Web app localization. In Rust.

·

Localization, often times stylized as l10n, is a process of adapting your website or web application to meet the requirements of specific target market (known as “locale”). It’s one of the 3 processes of going global, which include:

  1. Translation (t9n)—the process of translating the content to a target language
  2. Localization (i10n)—the process that I described above
  3. Internationalization (i18n)-the process of adapting numbers, prices, dates, etc—to a target market/locale

Today, I want to talk about localization, why I think some websites do it wrong, and how I did it in my recent side project: JustFax Online. Are you ready? Bon voyage!

Oh, Rust code included 🦀!

Step one—understanding your users

I want to start with the obvious—how do you understand where your users are coming from?

What not to do

Many websites, Google and PayPal among them, are doing it wrong. For some reason, they are obsessed with GeoIP. But let me tell you a story.

For the past 6 months, I’m nomading in Central America. People in Central America—speak Spanish. I, however, hablo poco español (Spanish for “I don’t speak too much Spanish”). But both Google and PayPal (and I believe there are many other websites), insists on serving me their websites in Spanish.

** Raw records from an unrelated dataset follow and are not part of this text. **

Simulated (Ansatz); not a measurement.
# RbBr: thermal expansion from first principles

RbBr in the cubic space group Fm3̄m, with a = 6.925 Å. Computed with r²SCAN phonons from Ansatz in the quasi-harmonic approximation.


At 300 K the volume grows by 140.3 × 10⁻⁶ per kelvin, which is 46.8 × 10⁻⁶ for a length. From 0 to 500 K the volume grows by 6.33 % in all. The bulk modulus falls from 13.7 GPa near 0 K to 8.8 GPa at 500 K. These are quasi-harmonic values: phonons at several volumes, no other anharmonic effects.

With PayPal, it’s easy, they have a language switcher at the bottom, so I waste 2 seconds of my life every time I need to pay with PayPal. Google, on the other hand, is more complicated. The other day, I was given access to a Google Document through my non Google account, and after opening it, I saw that it was entirely on Spanish. I wasn’t able to find a way to revert it back to English. Luckily I know the Google Docs interface well enough that I was able to manage it.

The reason I got served the Spanish version of their websites—is because my IP is originated from a Spanish-speaking country, in my case Mexico. Switching on VPN to a different country, with different language, would serve their website in that particular language.

I understand the desire of whoever made this decision to have a good user experience, but in my opinion it’s horrible, and there is a better way to do it.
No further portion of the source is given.